History of the Labyrinth

Christian churches used the labyrinth for prayer and meditation as early as 350. The oldest example in Algeria, North Africa, is inscribed with “Sancta Eclesia” (holy church) at the center, confirming its sacred use. The labyrinth design we are using first appeared in the Middles Ages. This design, built in the early thirteenth century, is the most famous and is in the inlaid floor of Chartres Cathedral, France. This archetypal design has been found all over the world: in classical Rome and Greece, Western Europe, the Near East, Africa, New Zealand, North America, and Southeast Asia.

People have always had a fascination with circular constructions, and varying forms of the labyrinth have been used in many ancient cultures and civilizations throughout human history. Therefore, it is not surprising that the labyrinth predates Christian history. Christianizing a pagan custom was a standard practice among Christians, as with the Christmas tree and yule log, and indeed the dates of Christmas and Easter themselves. It is a process that continues today in societies around the world. Prayer is a universal experience. It is a great strength of Christianity that it transforms culture from within. Any sincere researcher would be hard pressed to find any Christian observance, ritual, symbol, or practice that did not predate Christianity.

In the famous thirteenth-century French cathedral, the prayer labyrinth was used by pilgrims to complete their “holy obligation” to travel to the Holy Land sometime during their lives. This once-in-a-life-time journey was their opportunity to walk the path that Jesus walked while on earth. Today, Christians tour the Middle East to experience first hand the land of the Bible. These pilgrims walked on their knees while reciting prayers.

What the gospel says is true: “Indeed, God did not send the Son into the world to condemn the world, but in order that the world might be saved through him.” (John 3:17) The Church at Rome was admonished to, “not be conformed to this world, but be transformed by the renewing of your minds…” (Romans 12:2) The labyrinth, formerly a non-Christian element, has been transformed in Christ. As 2 Corinthians 5:17 states that in Christ, “everything old has passed away; see, everything has become new!”

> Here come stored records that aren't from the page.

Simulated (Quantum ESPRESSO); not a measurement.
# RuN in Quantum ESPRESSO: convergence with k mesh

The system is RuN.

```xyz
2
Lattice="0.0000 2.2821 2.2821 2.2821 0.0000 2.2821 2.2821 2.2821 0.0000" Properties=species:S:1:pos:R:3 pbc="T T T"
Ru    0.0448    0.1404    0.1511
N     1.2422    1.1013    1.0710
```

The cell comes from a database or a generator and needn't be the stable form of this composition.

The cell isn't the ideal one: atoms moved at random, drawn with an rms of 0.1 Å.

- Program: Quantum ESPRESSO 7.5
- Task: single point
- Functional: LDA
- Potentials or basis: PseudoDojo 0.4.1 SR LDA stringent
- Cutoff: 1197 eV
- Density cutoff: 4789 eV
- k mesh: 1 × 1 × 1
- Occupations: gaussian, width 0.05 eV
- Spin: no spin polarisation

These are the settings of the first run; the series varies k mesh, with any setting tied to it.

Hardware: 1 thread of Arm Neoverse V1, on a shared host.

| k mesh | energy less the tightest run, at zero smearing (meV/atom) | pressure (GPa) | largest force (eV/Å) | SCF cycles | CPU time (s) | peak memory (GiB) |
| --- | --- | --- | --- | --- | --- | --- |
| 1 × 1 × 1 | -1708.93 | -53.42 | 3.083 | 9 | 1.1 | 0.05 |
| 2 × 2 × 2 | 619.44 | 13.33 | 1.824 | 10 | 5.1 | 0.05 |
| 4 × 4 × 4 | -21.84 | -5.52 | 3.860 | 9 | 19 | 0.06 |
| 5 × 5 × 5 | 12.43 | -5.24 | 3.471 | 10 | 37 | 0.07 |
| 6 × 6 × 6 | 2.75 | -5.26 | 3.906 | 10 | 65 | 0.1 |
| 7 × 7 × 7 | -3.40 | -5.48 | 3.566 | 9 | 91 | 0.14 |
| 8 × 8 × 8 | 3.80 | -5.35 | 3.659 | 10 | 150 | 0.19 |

When we put the labyrinth into the perspective of world history and anthropology we see that to these earlier earthbound inhabitants the earth appeared flat. In December the sun seems to have paused, deciding whether to continue moving away from the earth, diminishing the light reaching earth. The prospect of the sun plunging earth into darkness was so terrifying to our ancient ancestors that they marked it by celebrating the winter solstice as one of their primary holy days. That night, December 21st, has the longest hours of darkness for those in the Northern Hemisphere. Fearful that darkness and death would rule over the earth, our ancient forebears circled sacred fires built on hilltops and in holy places. Roaring prayers of red and yellow flames petitioned the gods to bring back the sun.

The celebration that we know as Christmas was introduced at the time when Constantine proclaimed Christianity the state religion of Rome in order to supplant the pagan festival by a Christian one. Anyone not obedient could be beheaded. The Roman government realized the traditional festivals and observances would not be easily discarded by a decree. It was therefore decided that the Winter Solstice Festival of Saturn would be replaced by “The Mass of Christ,” which we now call Christmas.

The birth of Christ continues to be observed around December 21st, the longest hours of darkness for those of the Northern Hemisphere. Other examples of the church attempting to Christianize pagan observances and objects include the Christmas tree that came from the non-Christian Druids now found in almost every sanctuary, and the holly wreath hung on the door that was once used to drive away evil spirits. These, and many others, are common practices in our homes and places of worship. Former Spring Equinox rituals are now observed on the Christian calendar as Easter. And “Easter” was the name of a Goddess of Spring.